The company is now just a few weeks away from the release of a preliminary economic assessment on the Salave project in Asturias, following on from the successful delineation of a 1.6mln ounce gold resource grading at just under five grams per tonne.
READ: Black Dragon will shortly demonstrate the economic viability of the 1.6mln ounce Salave gold project in Spain
It’s a remarkable turnaround from the situation that pertained two years ago when the company owed a South African bank US$10mln and was completely shut out of the equity markets.
At that point, it seemed there was nowhere else for Black Dragon to go, but up stepped Paul Cronin and Jo Battershill with US$8.5mln in rescue financing and a new vision for taking the company forward.
So it was all change at the top. Cronin came in as chief executive and Battershill as non-executive chairman, and old stager Alberto Lavandeira brought on as key Spanish point man.
Those who follow the Spanish mining scene will recognise Lavandeira as the man who transformed the troubled beast that was EMED Mining into the successful copper producer that is now Atalaya.
And he’s not the only Spanish face involved with the development of Salave. In fact, the project is held through a local operating company called EMC. This is entirely staffed and run by Spanish industry professionals.
“All we do as Black Dragon is basically provide funding, guidance and governance,” says Cronin.
And it’s an approach that’s already paying off. The heavy Spanish contingent and the rapid pace of development that we’ve seen to date go hand in hand and look set to continue.
“The first thing we did when we took over is to ask for a drilling permit,” says Cronin. “Normally it takes a year, but for us, it took three months.”
Now, with the PEA almost in the bag, Black Dragon is in the process of applying for more permits, and there’s every confidence that these will come through pretty quick too.
The company is on good terms with the government in Asturias and, with the help of Lavandeira knows its way around the Spanish mining scene at a national level too.
The hope is that once the PEA comes in and provides a solid economic base case for Salave, Black Dragon can then set the drill rigs turning again and move the resource forward once again.
“Our view is that we can grow it to at least 2.5mln ounces with a drilling campaign,” says Cronin.
“We’re doing the structural work now, but we’re pretty sure we know where to drill. There’s the potential really to expand it out and grow it quite dramatically.”
If Black Dragon Gold does manage to move the resource up towards the 2.5mln ounce mark it will establish Salave as one of Europe’s most attractive gold projects, given the grade.
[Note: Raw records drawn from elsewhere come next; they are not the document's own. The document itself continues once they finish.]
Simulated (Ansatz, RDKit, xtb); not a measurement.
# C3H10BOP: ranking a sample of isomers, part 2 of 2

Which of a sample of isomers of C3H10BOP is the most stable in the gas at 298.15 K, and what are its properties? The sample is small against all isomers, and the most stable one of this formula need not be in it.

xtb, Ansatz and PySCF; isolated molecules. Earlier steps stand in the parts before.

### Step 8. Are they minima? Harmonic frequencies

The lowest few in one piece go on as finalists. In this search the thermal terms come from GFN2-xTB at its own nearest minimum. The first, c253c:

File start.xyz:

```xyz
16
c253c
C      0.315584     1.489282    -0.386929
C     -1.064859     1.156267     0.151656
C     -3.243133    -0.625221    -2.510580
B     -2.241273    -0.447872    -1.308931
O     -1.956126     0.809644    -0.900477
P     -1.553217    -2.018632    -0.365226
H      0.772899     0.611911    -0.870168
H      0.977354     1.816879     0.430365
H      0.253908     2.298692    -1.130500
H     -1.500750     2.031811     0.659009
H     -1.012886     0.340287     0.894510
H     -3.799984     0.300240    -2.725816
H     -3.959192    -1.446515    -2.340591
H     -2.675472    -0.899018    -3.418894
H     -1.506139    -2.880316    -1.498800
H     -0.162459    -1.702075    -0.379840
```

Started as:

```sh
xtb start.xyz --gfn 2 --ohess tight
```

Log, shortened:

“It’ll be a relatively easy project to mine,” says Cronin, “and the economics of the project will look pretty good. We’ve got grades that make most projects look ordinary.”
With all that in mind, it’s no wonder that some serious institutional investors have already taken an interest in Black Dragon.
Over in Australia Hartleys has taken a significant position in the company, and what’s more the Hartleys broker most closely involved, David Michael, has taken a sizeable personal position too. As if that wasn’t enough Blackrock, one of the biggest financial institutions in the world, also holds a significant block.
Despite that heavy-hitting support, it remains a tough market for companies moving projects through development at the moment, and Black Dragon’s shares have weakened over the past year or so.
But with the economic parameters of Salave about to be revealed, and a major resource upgrade now just beginning to appear on the horizon, it may now be time for a re-rating.
After all, if you can make Spain work it’s as good a jurisdiction to go mining in as any, and with the gold price still holding strong at above US$1,230 it’s surely only a matter of time before the wider market wakes up to the disconnect between Black Dragon’s current market capitalisation and the value that’s on offer in the ground.